One of my favorite moments in the Potter Puppet Pals video series on YouTube occurs when the puppet Harry Potter thumps his head on the wall and repeats, “Angst, angst, angst, angst.” Those five seconds encapsulate my feelings about the beginning of winter quarter. It’s cold (well, usually), the sun sets far too early, and everyone else you know is still on break.
The big deal about the start of winter quarter, though, is that it seems that nearly everybody is trying to figure out plans for the summer. This is probably also the peak time for people to express their frustration with the limitations of career services. A sentiment that I often hear (most recently expressed in a Maroon editorial) is that career services resources for students seeking jobs in industries besides finance and consulting should be augmented considerably. As part of the very substantial fraction of the student population looking into options besides business, I too would like University-provided job listings to be more in line with my interests and qualifications. However, I also think that students may be seeking change in the wrong places.
I don’t believe CAPS is willfully ignoring students’ wishes. It’s important to examine the possible explanations for why finance and consulting offerings are so much broader compared to other sectors. The listings may simply be a reflection of the entry-level job market for college graduates. Traditional journalism, for example, is not a field experiencing blistering growth right now. Moreover, it seems to me that other professions are structured in such a way that it is impractical for them to practice business-style recruitment. First, finance and consulting firms have relatively high and predictable turnover rates. Every year, they are going to have to train a new cohort of people who will start their jobs at around the same time. They can synchronize their hiring schedules with those of students since so many of their new hires will have just come out of school. In contrast, firms with fewer resources will probably want to avoid having a large number of jobs open up on an annual basis because it’s expensive to look for and train new employees frequently.
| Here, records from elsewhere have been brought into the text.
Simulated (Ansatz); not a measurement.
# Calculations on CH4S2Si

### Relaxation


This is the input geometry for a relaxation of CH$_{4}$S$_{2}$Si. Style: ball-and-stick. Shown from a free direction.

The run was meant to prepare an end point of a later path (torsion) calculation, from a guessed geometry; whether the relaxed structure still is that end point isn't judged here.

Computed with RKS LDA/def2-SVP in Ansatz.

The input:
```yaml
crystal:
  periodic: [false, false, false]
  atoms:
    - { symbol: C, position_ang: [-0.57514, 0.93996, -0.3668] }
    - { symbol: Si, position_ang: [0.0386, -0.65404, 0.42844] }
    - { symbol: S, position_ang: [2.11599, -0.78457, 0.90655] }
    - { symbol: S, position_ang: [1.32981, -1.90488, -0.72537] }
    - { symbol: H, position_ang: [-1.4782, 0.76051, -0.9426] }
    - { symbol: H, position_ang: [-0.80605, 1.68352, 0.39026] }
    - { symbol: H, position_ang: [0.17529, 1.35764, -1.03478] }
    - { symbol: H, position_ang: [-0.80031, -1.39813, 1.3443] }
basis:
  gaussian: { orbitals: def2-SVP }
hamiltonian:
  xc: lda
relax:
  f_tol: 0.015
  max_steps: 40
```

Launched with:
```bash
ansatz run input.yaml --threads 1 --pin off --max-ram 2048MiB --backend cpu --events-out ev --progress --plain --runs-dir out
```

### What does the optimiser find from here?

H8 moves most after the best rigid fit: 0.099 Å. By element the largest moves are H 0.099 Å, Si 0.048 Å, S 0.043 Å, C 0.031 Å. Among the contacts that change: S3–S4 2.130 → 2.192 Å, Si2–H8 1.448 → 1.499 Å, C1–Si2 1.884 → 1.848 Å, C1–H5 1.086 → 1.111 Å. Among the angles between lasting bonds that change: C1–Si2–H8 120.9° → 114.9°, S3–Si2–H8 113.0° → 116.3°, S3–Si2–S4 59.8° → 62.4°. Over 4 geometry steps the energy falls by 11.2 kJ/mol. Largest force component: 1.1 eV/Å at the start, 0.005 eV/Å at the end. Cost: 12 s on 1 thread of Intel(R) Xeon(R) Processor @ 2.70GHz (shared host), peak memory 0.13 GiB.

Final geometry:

It also takes time and money for organizations to recruit college students. I will venture a guess that organizations that do not pay their interns are not going to have the infrastructure in place to hold on-campus events at many different colleges. Furthermore, it is most worthwhile to recruit at the colleges where one’s organization expects to hire a relatively large number of students. That’s why it makes more sense for engineering firms to devote more resources to scoping out University of Illinois students than University of Chicago students, even though the University of Chicago has certainly graduated students who went on to work as engineers. Likewise, University of Chicago students are probably going to get more exposure to firms with a strong alumni presence, in part because such firms know that University of Chicago students want to work for them. Universities and their students’ top employers have a mutual relationship. The schools provide the talent, and the employers provide the jobs. CAPS isn’t perfect, but it also cannot control many of the factors that influence employers’ hiring practices.
To be honest, I think a lot of the complaints directed at CAPS are really expressions of frustration with what contemporary American society values. While I believe that finance and consulting firms are useful, I would prefer for people not to feel that they are being pushed into those sectors. The contributions that public service, nonprofits, and creative professions have made to society are certainly not inferior to those made by finance and consulting. Yet it’s the first three fields that are making a lot more headlines for shedding jobs and freezing paychecks. Unfortunately, I suspect that altering societal priorities is not a part of the job description for the CAPS staff.
Jane Huang is a second-year in the College.